What is significant about Mission Shakti?

Anti-sat weapons date back to Cold War:

  • Prime Minister announced that the DRDO-developed anti-satellite system A-SAT successfully destroyed a live satellite in the Low Earth Orbit. With this test, dubbed as Mission Shakti, India is only the fourth country after the U.S., Russia and China to have the technology.

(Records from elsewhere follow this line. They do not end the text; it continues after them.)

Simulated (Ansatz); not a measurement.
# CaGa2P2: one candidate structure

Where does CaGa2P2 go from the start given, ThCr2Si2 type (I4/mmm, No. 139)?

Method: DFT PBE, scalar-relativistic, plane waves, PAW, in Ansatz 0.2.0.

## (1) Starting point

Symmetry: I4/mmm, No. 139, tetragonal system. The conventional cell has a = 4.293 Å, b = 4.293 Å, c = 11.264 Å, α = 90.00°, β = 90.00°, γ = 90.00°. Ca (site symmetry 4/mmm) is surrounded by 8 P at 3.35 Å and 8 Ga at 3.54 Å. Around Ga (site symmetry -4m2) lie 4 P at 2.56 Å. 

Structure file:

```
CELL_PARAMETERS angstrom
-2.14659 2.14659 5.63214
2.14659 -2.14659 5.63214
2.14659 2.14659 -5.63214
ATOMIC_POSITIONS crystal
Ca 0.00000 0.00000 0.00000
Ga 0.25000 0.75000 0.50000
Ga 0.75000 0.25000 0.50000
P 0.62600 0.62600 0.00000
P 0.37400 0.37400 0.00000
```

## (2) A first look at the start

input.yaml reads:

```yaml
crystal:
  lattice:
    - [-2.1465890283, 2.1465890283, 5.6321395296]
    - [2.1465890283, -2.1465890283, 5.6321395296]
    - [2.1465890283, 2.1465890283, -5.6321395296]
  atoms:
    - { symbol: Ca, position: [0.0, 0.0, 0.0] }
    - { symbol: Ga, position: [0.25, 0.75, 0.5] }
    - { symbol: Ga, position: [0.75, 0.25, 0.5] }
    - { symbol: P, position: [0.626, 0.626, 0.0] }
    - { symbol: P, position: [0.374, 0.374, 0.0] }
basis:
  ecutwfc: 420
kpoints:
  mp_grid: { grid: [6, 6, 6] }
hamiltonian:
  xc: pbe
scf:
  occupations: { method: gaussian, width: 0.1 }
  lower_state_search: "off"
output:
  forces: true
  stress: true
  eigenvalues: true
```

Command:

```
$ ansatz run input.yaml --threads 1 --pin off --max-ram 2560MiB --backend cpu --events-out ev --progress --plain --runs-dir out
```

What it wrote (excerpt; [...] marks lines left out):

What are anti-satellite (ASAT) weapons?

  • They are missile-based systems to attack moving satellites. So far the United States, China and Russia were the only ones who’ve reported the ability to shoot down space objects from ground or airborne sources.
  • The development of such systems has a long history — fuelled by the Cold War between the United States and the former Soviet Union — with a waxing or waning of funding. There are different kinds of systems — those that can be launched from the ground or those vaulted from planes.
  • In the Cold War/Space Race era, 1985 was the last time that the United States had used an anti-satellite system to destroy its P-781 satellite that had instruments aboard to study solar radiation.
  • Anti-satellite weapons came back into popular currency after China conducted an anti-satellite missile test on January 11, 2007. The government officially confirmed this only on the January 23, after reports in several US media.
  • The target was a Chinese weather satellite — the FY-1C – that sailed at an altitude of 865 kilometres (537 mi). A year later, the United States launched ‘Operation Burnt Frost,’ the code name to intercept and destroy a non-functioning U.S. National Reconnaissance Office (NRO) satellite named USA-193.

What are India’s capabilities so far?

  • While ‘Mission Shakti’ may have targeted an object in outer space, India has long developed the ability to intercept incoming missiles. In 2011, a modified Prithvi missile, mimicked the trajectory of a ballistic missile with a 600-km range.
  • Radars at different locations swung into action, tracking the “enemy” missile, constructing its trajectory and passing on the information in real time to the Mission Control Centre (MCC) to launch the interceptor, an Advanced Air Defence (AAD) missile.
  • It had a directional warhead to go close to the adversarial missile before exploding to inflict damage on it.

What’s new about India’s ASAT system?

  • Prime Minister  announced the success of ‘Mission Shakti,’ an operation that demonstrated India’s anti-satellite missile capability by shooting down a live satellite. He described it as a “rare achievement” that puts the country in an exclusive club of space super powers.
  • The satellite was about 300 km away from earth but no details were shared regarding its ownership and what the satellite was used for and what were the reasons for choosing that particular satellite for the test.
  • India’s ASAT development has a long history with Dr V.K. Saraswat, Director-General of the Defence Research and Development Organisation stating in 2012 that India had “all the building blocks necessary” to integrate an anti-satellite weapon to neutralise hostile satellites in low earth and polar orbits.
  • However there was never any formal announcement of such a mission.

What are Low-Earth Orbit satellites?

  • The Indian satellite that was shot down was a Low-Earth Orbit (LEO) satellite. These are satellites roughly at an altitude of 2,000 kilometres from the earth and that’s the region where majority of satellites are concentrated.
  • A database from the Union of Concerned Scientists, a non government organisation based in the United States, says that there are at least 5 known Indian satellites in LEO: India PiSat, Resourcesat 2, Radar Imaging Satellites 1 and2 and SRMsat.